At 18:28 GMT, the Dow Jones Industrial Average rose 1.2% (558 points) to 47,006. The S&P 500 gained 0.7% (47 points) to 6,753, while the Nasdaq Composite added 0.4% (90 points) to 22,965.
The great-power competition of the twenty-first century is no longer fought on battlefields or in oil markets; it now takes place within the microscopic circuits of semiconductors. These components, once treated as the invisible backbone of consumer electronics, have become the front line of today’s global geopolitical divide. What began as a tariff-driven trade dispute has evolved into something far more serious: a full-scale technological war centered on a component tiny in size but immense in strategic value — the semiconductor chip. As the saying goes, “Whoever controls chips controls the world.” Control here means holding the keys to the future of artificial intelligence, quantum computing, global supply chains, and advanced weaponry. From TV remotes to satellites, silicon chips are everywhere.
The problem is that Washington views China’s technological rise as an existential threat to America’s position, while Beijing sees US tariffs as an attempt to halt its ascent before it begins. Every export ban, every subsidy program, and every market restriction now sends shockwaves across the globe, pulling allies and rivals alike into the race for semiconductors. These are not mere trade disputes, but a complex struggle that will determine who leads the next global order: the United States with its technological dominance, or China with its ambition for self-sufficiency. The stakes are higher than ever — nothing less than command of global power itself.

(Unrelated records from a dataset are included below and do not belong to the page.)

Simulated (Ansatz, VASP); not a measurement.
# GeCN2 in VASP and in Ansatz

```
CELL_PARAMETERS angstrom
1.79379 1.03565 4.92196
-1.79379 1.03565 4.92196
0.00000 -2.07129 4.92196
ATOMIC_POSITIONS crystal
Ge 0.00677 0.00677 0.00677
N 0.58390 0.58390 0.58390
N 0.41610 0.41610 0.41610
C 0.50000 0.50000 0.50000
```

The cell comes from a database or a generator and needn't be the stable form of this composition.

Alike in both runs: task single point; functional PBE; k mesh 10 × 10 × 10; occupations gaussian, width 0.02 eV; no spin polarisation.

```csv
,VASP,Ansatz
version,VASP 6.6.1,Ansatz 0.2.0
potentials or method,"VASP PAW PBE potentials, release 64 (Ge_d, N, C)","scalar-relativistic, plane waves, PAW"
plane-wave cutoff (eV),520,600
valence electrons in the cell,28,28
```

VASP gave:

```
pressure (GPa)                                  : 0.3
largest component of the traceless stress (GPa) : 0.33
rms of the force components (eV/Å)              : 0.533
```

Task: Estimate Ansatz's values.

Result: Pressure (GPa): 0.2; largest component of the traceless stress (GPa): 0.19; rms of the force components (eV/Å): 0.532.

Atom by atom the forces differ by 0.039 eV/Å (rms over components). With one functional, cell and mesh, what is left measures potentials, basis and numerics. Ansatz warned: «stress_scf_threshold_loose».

This rivalry began with tariffs in 2018, after Washington accused Beijing of intellectual-property theft and unfair trade practices. Those accusations triggered a trade war that rattled global markets, eventually morphing into a more strategic conflict: the semiconductor war. China’s view is shaped by what it calls the “Century of Humiliation,” seeing foreign pressure as yet another attempt to keep it technologically behind — making chipmaking both a political goal and a strategic endpoint.
Taiwan adds another layer of tension. The island produces the majority of the world’s advanced semiconductors and is home to TSMC, making it both a strategic asset and a potential flashpoint. The United States says it supports Taiwan to preserve its technological edge, while China’s goals go much further: reunification and breaking America’s grip. The “silicon war” is therefore tied to some of the world’s most dangerous geopolitical flashpoints. Chips are no longer just components — they are instruments of power. The US and China are no longer merely competing; they are locked in a war without bombs or missiles, fought through supply chains and microcircuits.
What makes the chip industry unique is that no single country can control the entire process. The United States leads in design and software; Taiwan and South Korea dominate advanced manufacturing; the Netherlands supplies essential lithography equipment; Japan provides specialized materials. China remains behind in the most advanced segments. Any disruption in America or Taiwan can cripple whole industries, making semiconductors one of the most significant geopolitical chokepoints in the world. And the implications go far beyond economics: chips power drones, hypersonic missiles, and modern tools of warfare. America’s strategic objective is clear — cut China off from the most advanced technologies to preserve US dominance.
The reality is stark: the next global war may not be fought with tanks or nuclear weapons, but with semiconductors. Whoever wins the chip war will not only control technology, but also the rules of the new global order. Silicon is now seen as the new oil, the new steel, even the new gunpowder of the twenty-first century.
The United States sees the chip war as the gateway to power in this century, which is why semiconductors have moved from the realm of commerce to the realm of strategy. They are no longer treated as consumer goods but as weapons of influence. Washington wants to preserve its status as the world’s sole superpower, and in the digital age, semiconductors are its sharpest weapon. Its strategy has two tracks: choke China’s technological progress and build a fortress of allies to defend America’s lead. This includes banning firms like Huawei and SMIC, blacklisting Chinese tech companies, and restricting advanced EUV and DUV lithography equipment.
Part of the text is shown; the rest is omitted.